Datasources are removed from Terraform state file when we run refresh

Datasources which have some depends_on either directly or if a datasource is present in a module which depends on another module or template the datasources are wiped off from state file when we run terraform refresh .

simple example

data “local_file” “foo” {
filename = “${path.module}/foo.bar”
depends_on = [null_resource.cluster]
}

terraform {
required_providers {
local = {
source = “hashicorp/local”
version = “2.2.3”
}
null = {
source = “hashicorp/null”
version = “3.2.1”
}
}
}

resource “null_resource” “cluster” {

Changes to any instance of the cluster requires re-provisioning

triggers = {
date = timestamp()
}

}

  1. terraform apply and terraform show
harinireddy@Harinis-MBP test-ds-refresh % terraform apply         

Terraform used the selected providers to generate the following execution plan. Resource actions are indicated with the following symbols:
  + create
 <= read (data resources)

Terraform will perform the following actions:

  # data.local_file.foo will be read during apply
  # (depends on a resource or a module with changes pending)
 <= data "local_file" "foo" {
      + content        = (known after apply)
      + content_base64 = (known after apply)
      + filename       = "./foo.bar"
      + id             = (known after apply)
    }

  # null_resource.cluster will be created
  + resource "null_resource" "cluster" {
      + id       = (known after apply)
      + triggers = {
          + "date" = (known after apply)
        }
    }

Plan: 1 to add, 0 to change, 0 to destroy.

Do you want to perform these actions?
  Terraform will perform the actions described above.
  Only 'yes' will be accepted to approve.

  Enter a value: yes

null_resource.cluster: Creating...
null_resource.cluster: Creation complete after 0s [id=5266093942093123266]
data.local_file.foo: Reading...
data.local_file.foo: Read complete after 0s [id=ad881bf69d02d5529818391e5eb0afea4c26349e]

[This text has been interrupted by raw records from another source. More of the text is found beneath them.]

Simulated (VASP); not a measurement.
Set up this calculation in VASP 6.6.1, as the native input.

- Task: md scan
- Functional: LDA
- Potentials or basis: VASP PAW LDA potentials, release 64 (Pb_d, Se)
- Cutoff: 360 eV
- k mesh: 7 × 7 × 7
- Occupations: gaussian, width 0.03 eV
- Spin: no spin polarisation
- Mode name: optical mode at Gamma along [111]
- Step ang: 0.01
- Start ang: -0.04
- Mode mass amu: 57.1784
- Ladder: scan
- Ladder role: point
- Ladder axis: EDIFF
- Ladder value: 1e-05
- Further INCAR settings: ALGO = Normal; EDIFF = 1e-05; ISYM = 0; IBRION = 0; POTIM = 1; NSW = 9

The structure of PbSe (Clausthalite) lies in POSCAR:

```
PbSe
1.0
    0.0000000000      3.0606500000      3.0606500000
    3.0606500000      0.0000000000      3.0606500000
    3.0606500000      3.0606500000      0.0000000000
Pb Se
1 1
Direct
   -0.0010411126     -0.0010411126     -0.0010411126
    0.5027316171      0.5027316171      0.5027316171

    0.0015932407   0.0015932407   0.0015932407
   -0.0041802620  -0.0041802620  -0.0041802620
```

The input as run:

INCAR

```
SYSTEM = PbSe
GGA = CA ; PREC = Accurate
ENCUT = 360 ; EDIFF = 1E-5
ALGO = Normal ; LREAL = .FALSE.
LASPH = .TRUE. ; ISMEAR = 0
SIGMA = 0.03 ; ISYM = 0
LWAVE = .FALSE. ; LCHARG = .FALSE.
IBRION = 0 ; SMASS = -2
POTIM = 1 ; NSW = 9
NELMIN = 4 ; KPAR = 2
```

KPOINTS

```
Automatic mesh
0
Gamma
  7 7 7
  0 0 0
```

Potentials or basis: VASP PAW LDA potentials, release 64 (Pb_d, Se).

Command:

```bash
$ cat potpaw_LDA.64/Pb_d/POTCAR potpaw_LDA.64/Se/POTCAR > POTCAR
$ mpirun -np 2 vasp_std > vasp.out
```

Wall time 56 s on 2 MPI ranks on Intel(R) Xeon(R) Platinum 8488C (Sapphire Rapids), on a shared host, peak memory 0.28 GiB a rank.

Apply complete! Resources: 1 added, 0 changed, 0 destroyed.
harinireddy@Harinis-MBP test-ds-refresh % terraform show 
# data.local_file.foo:
data "local_file" "foo" {
    content        = "hi hello"
    content_base64 = "aGkgaGVsbG8="
    filename       = "./foo.bar"
    id             = "ad881bf69d02d5529818391e5eb0afea4c26349e"
}

# null_resource.cluster:
resource "null_resource" "cluster" {
    id       = "5266093942093123266"
    triggers = {
        "date" = "2022-11-29T11:24:21Z"
    }
}

2)terraform refresh and terraform show

harinireddy@Harinis-MBP test-ds-refresh % terraform refresh
null_resource.cluster: Refreshing state... [id=5266093942093123266]
harinireddy@Harinis-MBP test-ds-refresh % terraform show   
# null_resource.cluster:
resource "null_resource" "cluster" {
    id       = "5266093942093123266"
    triggers = {
        "date" = "2022-11-29T11:24:21Z"
    }
}

Hi @hkantare,

Data sources are only kept in the final state as an implementation detail, though they can help with debugging at times. If values are needed externally from the data source, those should be assigned to root module outputs. Is there a reason you need the data source to be present in the state?

As for the behavior, I have a feeling that this is from some of the quirks in the old refresh command. I would try using the -refresh-only plan option and see if it gives you a different result with the current release.

I recently asked a question which led to some informative responses about data sources, which may be useful for more background reading: Why does `-refresh=false` not disable refresh of data sources?